HadoopHackDay was a major hit
Last weekend we had a Hadoop HackDay at the SlideShare office. Ten teams competed in all, including 3 teams from outside slideshare and 7 from slideshare. Nobody slept a wink (OK I may have dozed off for an hour or so, but the contestants kept cranking out code through the night). The hacks were uniformally impressive ... recommender systems, personalization engines, and classification systems, and operations monitoring / analytics were the most common themes.
Here's the top things I learned:
-Hack days rule as a way of learning new things. In a day, we were able to go from not knowing much about Hadoop to being able to build real systems with it. The competitive motivation + the ability to learn from each other really accelerated individual learning to an almost unbelievable extent. Everyone who competed produced working code that did something at least moderately impressive, even though only one team had any previous Hadoop experience!
-Infrastructure and Architecture are coming closer together, in that software engineers need to understand a LOT more about the core infrastructure in order to do their jobs. At times the hackday seemed as much an #awshackday as a #hadoophackday. Learning how to use ElasticMapReduce, EC2, S3, and Elastic Block Storage were as central to the experience as learning how to code in Pig and Hive.
-Pig and Hive, are very powerful languages for scripting Hadoop jobs. The final programs submitted by participants were often less than 100 lines long, yet performed very powerful transformations on large data sets. The learning curve was manageable, certainly much less than learning a new high-powered language like python or ruby.
-Elastic MapReduce (from Amazon) is the ultimate gateway drug for parellel computing. Every participant was able to start running simple hadoop programs in less than an hour, without installing anything on their laptops!). However, the versions of Hadoop and Pig that come with it are quite old, and given the number of nodes one will need in production, it will be much cheaper to run the cloudera distribution of hadoop on ec2 machines that you rent on the amazon spot market. For experimentation, it's hard to argue against Elastic MapReduce. The hosting bill for the entire hackday came to 22$!
-Hadoop is very resource-intensive! We started out using 1-node clusters to run our jobs against small subsets of data. Very quickly teams started upgrading to 5-node clusters due to the amount of time they were having to wait for results. Final runs against full data sets were powered by 10-node clusters of "medium" ec2 servers. You have no choice but to use cloud computing for these kinds of jobs, because it seems to me that production use could easily require 100s of nodes, and no one would want to buy that many servers for machines that they only use one hour a day.

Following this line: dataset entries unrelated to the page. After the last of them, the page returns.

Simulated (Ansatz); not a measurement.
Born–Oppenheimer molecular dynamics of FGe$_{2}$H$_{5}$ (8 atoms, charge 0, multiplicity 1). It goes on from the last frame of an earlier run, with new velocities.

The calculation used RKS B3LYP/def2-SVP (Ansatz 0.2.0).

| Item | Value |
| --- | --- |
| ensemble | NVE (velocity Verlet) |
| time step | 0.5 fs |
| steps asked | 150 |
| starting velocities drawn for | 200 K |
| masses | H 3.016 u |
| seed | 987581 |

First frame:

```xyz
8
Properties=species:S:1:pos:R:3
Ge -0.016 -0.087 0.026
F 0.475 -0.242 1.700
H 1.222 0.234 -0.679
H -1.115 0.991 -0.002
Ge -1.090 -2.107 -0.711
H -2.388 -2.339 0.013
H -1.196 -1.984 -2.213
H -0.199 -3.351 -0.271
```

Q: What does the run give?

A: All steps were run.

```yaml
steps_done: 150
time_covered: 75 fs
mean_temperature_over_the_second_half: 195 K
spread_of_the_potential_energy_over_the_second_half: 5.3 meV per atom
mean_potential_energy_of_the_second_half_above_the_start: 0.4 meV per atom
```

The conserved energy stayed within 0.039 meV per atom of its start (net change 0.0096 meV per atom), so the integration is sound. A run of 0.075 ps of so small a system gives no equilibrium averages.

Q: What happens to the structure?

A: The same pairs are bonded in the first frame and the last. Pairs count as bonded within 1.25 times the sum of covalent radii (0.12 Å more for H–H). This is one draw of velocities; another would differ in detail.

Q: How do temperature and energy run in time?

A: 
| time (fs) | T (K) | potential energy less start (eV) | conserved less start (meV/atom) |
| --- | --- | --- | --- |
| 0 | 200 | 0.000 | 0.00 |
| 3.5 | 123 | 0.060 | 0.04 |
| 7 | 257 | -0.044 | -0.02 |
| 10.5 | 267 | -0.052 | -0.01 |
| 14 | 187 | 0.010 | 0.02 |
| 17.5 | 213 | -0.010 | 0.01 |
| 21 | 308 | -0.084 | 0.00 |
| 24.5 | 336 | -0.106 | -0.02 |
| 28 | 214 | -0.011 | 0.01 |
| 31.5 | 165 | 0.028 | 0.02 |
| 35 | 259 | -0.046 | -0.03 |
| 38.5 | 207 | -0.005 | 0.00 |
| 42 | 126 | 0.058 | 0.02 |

-Moving data to the compute cluster was more of a limiting factor than we had anticipated. Most people wanted to work on BIG (at least 1GB) data sets, and copying that from the slideshare cluster to s3, then from s3 to the hadoop file sytem took a lot of time. If this is a limiting factor for your app, you'll need host your whole app in the cloud, or use a physical hosting provider who also provides cloud computing services (like softlayer or rackspace).
That's it! We can't wait to start diving into using hadoop in production, and we'll probably organize more public hackdays in the next few months, since this one was so successful.